Iran Threatens Ships in Hormuz Strait; Rubio Pushes Back on Transit Fees

Iran has once again put ships on notice: pass through the Strait of Hormuz without permission from Tehran, and face the consequences. The warning came even as ongoing negotiations aim to resolve the regional conflict and a United Nations-backed effort begins moving vessels that had been stuck during the fighting.

Iran’s Revolutionary Guards, the ideological branch of the country’s military, issued a formal statement Thursday declaring that the only permitted route through the strategic waterway is one that Iran itself has designated.

“The only authorized route for passage through the Strait of Hormuz is the route announced by the Islamic Republic of Iran,” the Revolutionary Guards stated, adding that any ship crossing without that authorization would be “unacceptable and extremely dangerous.”

The Guards also took aim at a separate route through the strait that they said had been announced by “certain authorities,” rejecting it as illegitimate.

The warning came after a spokesperson for a United Nations shipping agency confirmed that vessels previously trapped by the conflict had begun moving through the Strait of Hormuz. The International Maritime Organization said the operation — which took months to plan and only began rolling out during the ceasefire — is designed to allow hundreds of ships carrying approximately 11,000 sailors stranded in the Gulf to safely pass through.

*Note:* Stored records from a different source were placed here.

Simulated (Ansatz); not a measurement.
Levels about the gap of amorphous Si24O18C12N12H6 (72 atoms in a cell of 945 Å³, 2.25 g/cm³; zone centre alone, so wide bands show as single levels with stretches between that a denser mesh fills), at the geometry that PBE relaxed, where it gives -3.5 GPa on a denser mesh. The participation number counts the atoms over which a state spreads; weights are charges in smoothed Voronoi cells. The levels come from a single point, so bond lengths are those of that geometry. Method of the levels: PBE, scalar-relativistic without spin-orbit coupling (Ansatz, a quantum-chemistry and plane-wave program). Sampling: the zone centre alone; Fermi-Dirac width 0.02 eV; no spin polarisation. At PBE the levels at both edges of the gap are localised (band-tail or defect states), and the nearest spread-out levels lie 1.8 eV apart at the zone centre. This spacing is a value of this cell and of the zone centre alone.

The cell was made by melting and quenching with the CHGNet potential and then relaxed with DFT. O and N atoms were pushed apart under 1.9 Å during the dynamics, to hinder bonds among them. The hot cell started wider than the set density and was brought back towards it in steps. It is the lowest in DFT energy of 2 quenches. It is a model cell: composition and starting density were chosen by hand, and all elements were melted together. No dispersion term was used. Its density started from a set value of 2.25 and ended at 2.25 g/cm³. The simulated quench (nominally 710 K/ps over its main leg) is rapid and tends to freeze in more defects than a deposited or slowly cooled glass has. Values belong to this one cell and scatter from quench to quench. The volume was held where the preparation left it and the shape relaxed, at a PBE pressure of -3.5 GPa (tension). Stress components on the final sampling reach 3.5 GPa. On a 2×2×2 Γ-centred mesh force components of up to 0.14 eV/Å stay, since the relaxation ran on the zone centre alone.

Adding another layer of tension, Iran has signaled its intention to charge what it calls “maritime service fees” — not tolls, it insists — for ships transiting the strait. That idea drew a sharp rebuke from US Secretary of State Marco Rubio, who addressed the matter at a Gulf Cooperation Council meeting held in Bahrain.

“International waterways do not belong to any nation state. This is a foundational principle in the world today, without which the world would be in total chaos,” Rubio said.

He went further, warning of the global implications of allowing such fees to stand: “If in fact we accepted that you can charge money to use an international waterway because it happens to be near your territorial space, well then this will spread throughout the world like a contagion.”

Rubio added that while the Trump administration remains committed to reaching a resolution through a signed memorandum of understanding, it is not willing to accept peace “at any price” — and will not tolerate fees being imposed on ships using the Strait of Hormuz.

The strait is a narrow passage between Iran and the Gulf states that serves as a critical chokepoint for global energy supplies, with approximately 20% of the world’s crude oil and liquefied natural gas passing through it under normal conditions.